New Senate Bill Aims To Lower Home Prices by Cutting Tariffs on Building Materials

by Tristan Navera

skyline-of-jacksonville

A group of Senate Democrats introduced a bill to exempt home construction materials from tariffs, a move the National Association of Home Builders has pushed for.

S. 3943 would automatically exempt a list of building materials from current and future tariffs. It would also require the Department of Commerce to create a process for companies to apply for tariff exemptions.

The bill's sponsors, Sens. Jacky Rosen of Nevada and Chris Coons of Delaware, said the bill is a response to the new tariffs President Donald Trump imposed last month. After the Supreme Court struck down many he imposed under emergency powers, Trump imposed new ones under different legal justifications.

"We know that one way to address the affordable housing crisis is by making it easier and cheaper for developers to build more housing—but Trump has done the complete opposite over the past year by imposing cost-raising tariffs on virtually all homebuilding materials,” Rosen said in a statement.

The bill's other sponsors are all Democrats. They include Sens. Lisa Blunt Rochester of Delaware, Tim Kaine of Virginia, Andy Kim of New Jersey, Angela Alsobrooks of Maryland, and Martin Heinrich of New Mexico. All said they aim to blunt rising homebuilding costs.

Still, the bill may face an uphill battle. Trump doubled down on his tariff policies in last week's State of the Union address. He said other countries were making trade deals he thought would financially benefit the United States.

Builders say tariffs create market pessimism

The NAHB has been a proponent of excluding homebuilding materials from the tariffs. Chairman Bill Owens said the tariffs disrupt supply chains and introduce market uncertainty.

“Roughly 60% of builders have already seen cost increases due to tariffs, which means higher housing costs for American homebuyers and renters,” Owens said. “This bill is an important step forward to create more certainty for American businesses and to address the nation’s housing affordability challenges.”

The NAHB estimates homebuilders imported $14 billion in construction materials in 2024. That represents 7% of the $204 billion in materials used on single-family and multifamily building that year.

Some materials have greater exposure. Take softwood lumber, which is used in framing, sheathing, and exterior work. U.S. homebuilders import a quarter of their supply, and 85% of those imports come from Canada. Steel and aluminum, which are imported from around the world, are another risk. That led to a run on nails and other homebuilding materials.

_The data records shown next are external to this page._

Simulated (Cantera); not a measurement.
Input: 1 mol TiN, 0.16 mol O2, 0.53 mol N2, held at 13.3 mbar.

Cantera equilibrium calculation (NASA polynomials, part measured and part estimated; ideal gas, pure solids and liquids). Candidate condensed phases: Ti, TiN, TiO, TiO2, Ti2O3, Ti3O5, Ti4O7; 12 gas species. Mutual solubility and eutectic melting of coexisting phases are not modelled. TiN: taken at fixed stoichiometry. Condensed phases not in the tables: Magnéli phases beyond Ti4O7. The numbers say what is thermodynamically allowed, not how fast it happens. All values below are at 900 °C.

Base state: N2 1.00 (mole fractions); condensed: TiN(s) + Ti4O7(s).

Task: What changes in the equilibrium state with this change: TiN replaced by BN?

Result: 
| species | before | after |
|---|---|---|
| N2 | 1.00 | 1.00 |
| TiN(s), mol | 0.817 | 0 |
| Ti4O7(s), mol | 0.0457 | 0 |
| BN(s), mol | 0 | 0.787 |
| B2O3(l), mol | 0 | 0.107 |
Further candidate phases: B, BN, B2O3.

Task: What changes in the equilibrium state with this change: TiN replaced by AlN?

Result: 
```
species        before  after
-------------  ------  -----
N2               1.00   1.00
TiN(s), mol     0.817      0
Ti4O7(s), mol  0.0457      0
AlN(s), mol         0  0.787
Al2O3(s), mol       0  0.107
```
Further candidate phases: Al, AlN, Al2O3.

The cost of building materials rose 34% from 2020 to 2025. The NAHB/Wells Fargo Housing Market Index April 2025 survey estimated that translated to $10,900 per home. That was before tariff impacts began to sink in. The NAHB says homebuilders have since slowed the pace of their work on pessimism over the market.

"Lumber and building material dealers operate within a supply chain that depends on stable and predictable trade policy,” said Jonathan Paine, president and CEO of the National Lumber and Building Material Dealers Association. “Tariffs on essential construction inputs have been shown to increase costs, create market volatility, and can delay or discourage new housing starts."